In the early months of 2014, President Obama announced an initiative to grant clemency to nonviolent offenders serving long prison sentences. More than 35,000 inmates — about 16 percent of the federal prison population — have applied to have their sentences shortened under the Justice Department-led program. In order sort through the influx of applications, the department has recruited pro bono attorneys.

More than 1,000 lawyers from 323 law firms and organizations nationwide are reviewing the applications.

The initiative followed President Obama’s 2010 Fair Sentencing Act, which did away with the five-year mandatory minimum sentence for the simple possession of crack cocaine and reduced the disparity between convictions for crack and powder cocaine. But thousands of inmates are still serving federally mandated prison terms under the old sentencing laws.

“We had decades of harsh sentencing,” said Marjorie J. Peerce, a partner at Ballard Spahr in New York, whose lawyers have been screening clemency applications. “People were going to jail for decades because they were drug addicts selling a little bit of crack. There was such a disparity, and it was disproportionately affecting minorities.”

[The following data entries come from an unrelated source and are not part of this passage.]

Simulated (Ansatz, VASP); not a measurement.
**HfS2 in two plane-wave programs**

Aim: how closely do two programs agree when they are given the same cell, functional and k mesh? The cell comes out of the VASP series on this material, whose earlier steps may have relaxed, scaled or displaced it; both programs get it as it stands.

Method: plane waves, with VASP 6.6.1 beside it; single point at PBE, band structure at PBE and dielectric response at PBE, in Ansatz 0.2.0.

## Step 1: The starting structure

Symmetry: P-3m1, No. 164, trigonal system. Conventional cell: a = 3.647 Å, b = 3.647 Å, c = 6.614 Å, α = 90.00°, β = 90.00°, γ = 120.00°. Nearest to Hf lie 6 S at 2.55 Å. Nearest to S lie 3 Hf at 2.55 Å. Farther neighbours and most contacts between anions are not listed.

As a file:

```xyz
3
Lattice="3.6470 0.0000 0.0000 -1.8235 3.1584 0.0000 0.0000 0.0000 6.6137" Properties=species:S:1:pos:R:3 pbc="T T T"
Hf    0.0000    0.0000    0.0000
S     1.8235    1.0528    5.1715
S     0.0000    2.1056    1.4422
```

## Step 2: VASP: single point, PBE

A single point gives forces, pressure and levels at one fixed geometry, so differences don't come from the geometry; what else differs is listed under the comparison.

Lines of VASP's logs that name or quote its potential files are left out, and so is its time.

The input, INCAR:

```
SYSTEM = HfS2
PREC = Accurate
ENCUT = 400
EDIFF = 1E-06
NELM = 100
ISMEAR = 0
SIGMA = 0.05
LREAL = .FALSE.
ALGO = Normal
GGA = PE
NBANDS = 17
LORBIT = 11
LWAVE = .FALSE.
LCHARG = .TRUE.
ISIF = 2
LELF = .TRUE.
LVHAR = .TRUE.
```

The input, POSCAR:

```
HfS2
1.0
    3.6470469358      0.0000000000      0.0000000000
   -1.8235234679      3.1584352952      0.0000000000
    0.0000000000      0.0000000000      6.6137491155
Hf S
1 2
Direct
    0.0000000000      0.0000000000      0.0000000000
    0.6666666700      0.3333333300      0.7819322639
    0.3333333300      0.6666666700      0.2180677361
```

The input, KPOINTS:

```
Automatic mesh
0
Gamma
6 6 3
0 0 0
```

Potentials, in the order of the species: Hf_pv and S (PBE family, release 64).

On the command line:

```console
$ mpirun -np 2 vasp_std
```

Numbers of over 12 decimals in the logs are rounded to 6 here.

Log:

The process has been slow. The lawyers are dealing with clients with complex cases and a limited ability to communicate because they’re incarcerated. Most prisoners who requested assistance from the lawyers sent applications electronically through the Bureau of Prisons computers, but thousands who didn’t have computer access filled out paper applications that had to be manually entered into a database the attorneys have built.